The performance of a question answering model is measured with Exact Match (EM) or accuracy with respect to the ground-truth answers.
SQuAD (Stanford Question Answering Dataset)
The dataset that is used the most as an academic benchmark for extractive question answering is SQuAD (The Stanford Question Answering Dataset). SQuAD is a reading comprehension dataset, consisting of questions posed by crowd-workers on a set of Wikipedia articles, where the answer to every question is a segment of text from the corresponding reading passage. It contains 100,000+ question-answer pairs on 500+ articles.
There is also a harder SQuAD v2 benchmark, which includes questions that don’t have an answer. It combines the 100,000 questions in SQuAD1.1 with over 50,000 unanswerable questions written adversarially by crowd-workers to look similar to answerable ones.
Some of the best models are Retro-Reader and ALBERT.
HotpotQA
HotpotQA is a question answering dataset collected on the English Wikipedia, containing about 113K crowd-sourced questions that are constructed to require the introduction paragraphs of two Wikipedia articles to answer.
Models are evaluated on their answer accuracy and explainability, where the former is measured as the overlap between the predicted and gold answers with Exact Match (EM) and unigram F1, and the latter concerns how well the predicted supporting fact sentences match human annotation (Supporting Fact EM/F1). A joint metric is also reported on this dataset, which encourages systems to perform well on both tasks simultaneously.
Some of the best models are BigBird, AISO, and HopRetriever.
TriviaQA
TriviaQA is a realistic text-based question answering dataset which includes 950K question-answer pairs from 662K documents collected from Wikipedia and the web. The difficulty in TriviaQA is that the answer to a question may not be directly obtained by span prediction and the context is very long.

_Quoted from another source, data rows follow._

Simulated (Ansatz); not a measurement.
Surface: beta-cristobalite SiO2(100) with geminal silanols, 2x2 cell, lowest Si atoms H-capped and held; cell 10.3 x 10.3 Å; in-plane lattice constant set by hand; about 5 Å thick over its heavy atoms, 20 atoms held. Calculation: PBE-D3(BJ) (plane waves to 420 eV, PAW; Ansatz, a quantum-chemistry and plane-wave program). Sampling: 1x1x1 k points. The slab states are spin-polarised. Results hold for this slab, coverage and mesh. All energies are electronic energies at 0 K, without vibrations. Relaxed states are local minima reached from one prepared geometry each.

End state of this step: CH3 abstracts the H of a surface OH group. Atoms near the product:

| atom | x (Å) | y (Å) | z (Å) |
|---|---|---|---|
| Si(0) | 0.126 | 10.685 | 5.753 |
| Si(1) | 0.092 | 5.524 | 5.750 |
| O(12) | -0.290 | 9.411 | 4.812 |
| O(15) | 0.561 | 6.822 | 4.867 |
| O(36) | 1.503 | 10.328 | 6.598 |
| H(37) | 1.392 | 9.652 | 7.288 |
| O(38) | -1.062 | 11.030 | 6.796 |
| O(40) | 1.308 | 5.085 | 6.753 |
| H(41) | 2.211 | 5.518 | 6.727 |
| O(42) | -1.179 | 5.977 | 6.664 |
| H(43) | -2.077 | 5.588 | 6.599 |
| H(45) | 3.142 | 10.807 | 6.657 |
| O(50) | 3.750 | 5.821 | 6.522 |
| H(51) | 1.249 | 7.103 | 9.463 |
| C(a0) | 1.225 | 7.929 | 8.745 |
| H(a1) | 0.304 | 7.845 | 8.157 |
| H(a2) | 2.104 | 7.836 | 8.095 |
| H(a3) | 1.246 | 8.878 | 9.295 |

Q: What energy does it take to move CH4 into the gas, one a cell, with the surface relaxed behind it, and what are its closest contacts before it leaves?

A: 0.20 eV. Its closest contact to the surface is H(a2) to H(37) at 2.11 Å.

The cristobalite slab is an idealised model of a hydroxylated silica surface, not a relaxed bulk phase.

Some of the best models are SpanBERT, BigBird, and LinkBERT.
Machine Translation
Machine translation is the task of translating a sentence in a source language to a different target language. Recently, encoder-decoder attention-based architectures like BERT have attained major improvements in machine translation.
Some of the most commonly used evaluation metrics for machine translation systems include BLEU, METEOR, NIST, and others.
WMT 2014
WMT 2014 is a collection of datasets from the Ninth Workshop on Statistical Machine Translation, featuring translation tasks.
Some of the best models are Transformer Cycle, Noisy Back-translation, and Transformer+Rep.
Text Classification
Text classification is the task of assigning a sentence or document an appropriate category. Text classification problems include emotion classification, news classification, and citation intent classification, among others.
In recent years, deep learning techniques like XLNet and RoBERTa have attained some of the biggest performance jumps for text classification problems.
AG News (AG’s News Corpus)
AG News (AG’s News Corpus) is made of titles and description fields of articles from the classes “World”, “Sports”, “Business”, and “Sci/Tech”. The AG News contains 30,000 training and 1,900 test samples per class.
Some of the best models are XLNet, BERT-ITPT-FiT, L MIXED, and ULMFiT.
DBpedia
DBpedia is a project aiming to extract structured content from the information created in the Wikipedia project. DBpedia allows users to semantically query relationships and properties of Wikipedia resources, including links to other related datasets.
Some of the best models are XLNet, Bidirectional Encoder Representations from Transformers, and BERT large.
Sentiment Analysis
Sentiment analysis is the task of classifying the polarity of a given text. For instance, a text-based tweet can be categorized as either “positive”, “negative”, or “neutral”.
Recently, deep learning techniques, such as RoBERTa and T5, are used to train high-performing sentiment classifiers that are evaluated using metrics like F1, recall, and precision.
SST (Stanford Sentiment Treebank)
The Stanford Sentiment Treebank is a corpus with fully labeled parse trees that allows for a complete analysis of the compositional effects of sentiment in language. The corpus consists of 11,855 single sentences extracted from movie reviews.
Each phrase is labeled as either negative, somewhat negative, neutral, somewhat positive, or positive. The corpus with all 5 labels is referred to as SST-5 or SST fine-grained. Binary classification experiments on full sentences refer to the dataset as SST-2 or SST binary.
Some of the best models are SMART-RoBERTa Large, T5–3B, and MUPPET Roberta Large.
Conclusions and next steps
In this article, we saw some of the commonly used benchmarks for Language Modeling, Question Answering, Machine Translation, Text Classification, and Sentiment Analysis.
Possible next steps are:
- Explore the paperswithcode NLP area to find out about other benchmarks.
- Learn about the GLUE set of benchmarks.
- Learn about the SuperGLUE set of benchmarks.